Faculties, Colleges, and Research Ethics

Lincoln -- Two recent happenings in higher education may seem disparate but should be considered together. One is a seminar lecture on the IANR campus at the University of Nebraska by trial lawyer David Domina; another is the closing of Sweet Briar College in Virginia.

The Domina lecture, available here, includes at minute 31:45 this statement:

When you want a grant to do research at your university, you get the grant from one of the companies that produces that kind of a [seed corn] bag and you are expected to produce a result for them or you don't get it back the next time. And everyone in this room knows that's true. It hurts to admit it and we seldom say it out loud.

So this is what research in the 21st Century has come to. I am in no position to disagree. As a former higher education researcher and research administrator, I find the statement rings true. Some researchers themselves have pointed this out by showing strong associations between funding sources and findings.
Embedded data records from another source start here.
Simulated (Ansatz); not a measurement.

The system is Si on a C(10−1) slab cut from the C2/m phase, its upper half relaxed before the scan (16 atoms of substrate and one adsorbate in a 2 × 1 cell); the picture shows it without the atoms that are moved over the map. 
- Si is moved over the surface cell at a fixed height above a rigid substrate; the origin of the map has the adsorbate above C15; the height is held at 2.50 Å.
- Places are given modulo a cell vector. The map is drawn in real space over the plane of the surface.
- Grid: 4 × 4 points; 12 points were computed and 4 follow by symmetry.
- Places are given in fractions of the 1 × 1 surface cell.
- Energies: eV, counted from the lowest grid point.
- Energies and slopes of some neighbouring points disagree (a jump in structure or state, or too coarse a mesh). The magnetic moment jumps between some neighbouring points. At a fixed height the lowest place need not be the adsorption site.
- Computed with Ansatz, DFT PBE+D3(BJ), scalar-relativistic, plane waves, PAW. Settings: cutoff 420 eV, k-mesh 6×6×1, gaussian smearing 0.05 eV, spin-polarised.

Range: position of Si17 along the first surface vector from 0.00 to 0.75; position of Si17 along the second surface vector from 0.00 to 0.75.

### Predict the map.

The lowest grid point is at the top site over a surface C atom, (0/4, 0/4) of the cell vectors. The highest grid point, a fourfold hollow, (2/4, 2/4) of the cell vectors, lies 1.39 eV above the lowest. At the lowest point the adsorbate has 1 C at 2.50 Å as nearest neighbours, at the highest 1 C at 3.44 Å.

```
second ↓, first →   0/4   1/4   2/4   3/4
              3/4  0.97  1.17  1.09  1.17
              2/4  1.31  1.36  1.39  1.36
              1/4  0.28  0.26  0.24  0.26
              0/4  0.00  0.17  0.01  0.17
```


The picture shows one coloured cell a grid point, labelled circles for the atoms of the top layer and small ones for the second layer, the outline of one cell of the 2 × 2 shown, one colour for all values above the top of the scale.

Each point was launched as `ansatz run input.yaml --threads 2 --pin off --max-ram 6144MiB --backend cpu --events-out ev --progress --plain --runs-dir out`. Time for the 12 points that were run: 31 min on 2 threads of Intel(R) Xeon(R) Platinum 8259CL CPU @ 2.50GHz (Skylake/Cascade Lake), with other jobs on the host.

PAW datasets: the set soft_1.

One remedy against for-sale research has been peer review, but even this process is doubtful when the whole research endeavor is being corrupted. Are faculty at one land-grant college going to undermine faculty at another when they are all dependent on the same grant sources? No. Will faculty in a college of the same university critique another faculty at the same institution? No; there will be hell to pay from university PR offices. Will governors and state legislatures come up with tax dollars to keep research independent from outside funding interests? No; this is not on anyone's agenda.

Which brings the discussion to Sweet Briar. One of the historical strengths of higher education in America has been that not all faculties are funded by the same sources. Some are funded by sources beyond the control of business interests; some are even beyond the control of government appropriations. The country needs colleges where faculties are free to pursue truth without pressures by funding sources, private or public. Anytime a college, especially an independent one like Sweet Briar, goes down, it is a loss for the entire higher education endeavor.

Does the Commonwealth of Virginia know what it is losing? Sweet Briar is an independent, not-for-profit college operating as a public trust. It has benefitted over generations by benevolent policies making it tax-exempt, in recognition of its value to the public interest. Does the Sweet Briar board of directors itself know what it is closing down? From the account in The Chronicle of Higher Education, the board felt badly about what it would be doing to its own faculty, but only in a personal sense. The board gave up without a fight, without letting the public know what it was about to do.

At the least, the board should have involved commonwealth officials. The attorney general will necessarily be involved anyway, sorting out the messy legal details. Pollyannas will say all is well, not to worry: Sweet Briar and its kind are dispensable. But the funding model for American higher education is broken; Sweet Briar is getting so much attention nationally because it may be only the first of many colleges that will see no alternative to closing.

Even if the Sweet Briar faculty is not a research faculty in the sense it could or would critique the methods and findings of seed corn research, its faculty and many like it across the country are in a position to teach research ethics. I was on a university panel last week with a fellow panelist who attended Indiana Wesleyan. It was the faculty there, he said, who instilled in him the perspective to know how and when he should act when he witnessed wrongdoing. What kind of lessons are we teaching students when our faculties at too many institutions are selling out to who is paying for their research?

Congress is getting on on the act and may try to force disclosure of research funding sources. Which may be a necessary step, but disclosure alone is no substitute for faculty integrity in the first place.